Linear Probing, basically, has a step of 1 and that's easy to do. When searching, inserting or removing an element from the Hash Table, I need to calculate an hash and for that I do this:
index = hash_function(key) % table_size;
Then, while searching, inserting or removing I loop through the table until I find a free bucket, like this:
do {
if(/* CHECK IF IT'S THE ELEMENT WE WANT */) {
// FOUND ELEMENT
return;
} else {
index = (index + 1) % table_size;
}
while(/* LOOP UNTIL IT'S NECESSARY */);
As for Quadratic Probing, I think what I need to do is change how the "index" step size is calculated but that's what I don't understand how I should do it. I've seen various pieces of code, and all of them are somewhat different.

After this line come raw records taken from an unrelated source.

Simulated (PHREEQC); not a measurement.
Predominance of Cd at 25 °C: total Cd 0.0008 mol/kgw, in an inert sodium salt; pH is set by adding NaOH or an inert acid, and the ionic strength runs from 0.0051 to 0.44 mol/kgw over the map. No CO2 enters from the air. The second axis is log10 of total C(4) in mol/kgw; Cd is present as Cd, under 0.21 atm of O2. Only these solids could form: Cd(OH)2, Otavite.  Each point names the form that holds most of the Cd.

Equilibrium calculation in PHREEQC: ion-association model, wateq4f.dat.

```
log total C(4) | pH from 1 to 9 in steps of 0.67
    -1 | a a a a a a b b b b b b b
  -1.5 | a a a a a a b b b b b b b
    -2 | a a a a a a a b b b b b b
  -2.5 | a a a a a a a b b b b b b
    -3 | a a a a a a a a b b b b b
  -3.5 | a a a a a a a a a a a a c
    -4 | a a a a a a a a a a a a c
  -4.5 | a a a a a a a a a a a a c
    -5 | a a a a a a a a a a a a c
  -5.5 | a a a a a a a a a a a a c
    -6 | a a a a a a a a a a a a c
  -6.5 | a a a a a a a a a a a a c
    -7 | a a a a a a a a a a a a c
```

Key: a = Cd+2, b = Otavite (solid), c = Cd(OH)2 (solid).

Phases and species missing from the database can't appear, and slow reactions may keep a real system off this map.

Also, I've seen some implementations of Quadratic Probing where the hash function is changed to accommodated that (but not all of them). Is that change really needed or can I avoid modifying the hash function and still use Quadratic Probing?
EDIT:
After reading everything pointed out by Eli Bendersky below I think I got the general idea. Here's part of the code at http://eternallyconfuzzled.com/tuts/datastructures/jsw_tut_hashtable.aspx:
15 for ( step = 1; table->table[h] != EMPTY; step++ ) {
16 if ( compare ( key, table->table[h] ) == 0 )
17 return 1;
18
19 /* Move forward by quadratically, wrap if necessary */
20 h = ( h + ( step * step - step ) / 2 ) % table->size;
21 }
There's 2 things I don't get... They say that quadratic probing is usually done using c(i)=i^2. However, in the code above, it's doing something more like c(i)=(i^2-i)/2
I was ready to implement this on my code but I would simply do:
index = (index + (index^index)) % table_size;
...and not:
index = (index + (index^index - index)/2) % table_size;
If anything, I would do:
index = (index + (index^index)/2) % table_size;
...cause I've seen other code examples diving by two. Although I don't understand why...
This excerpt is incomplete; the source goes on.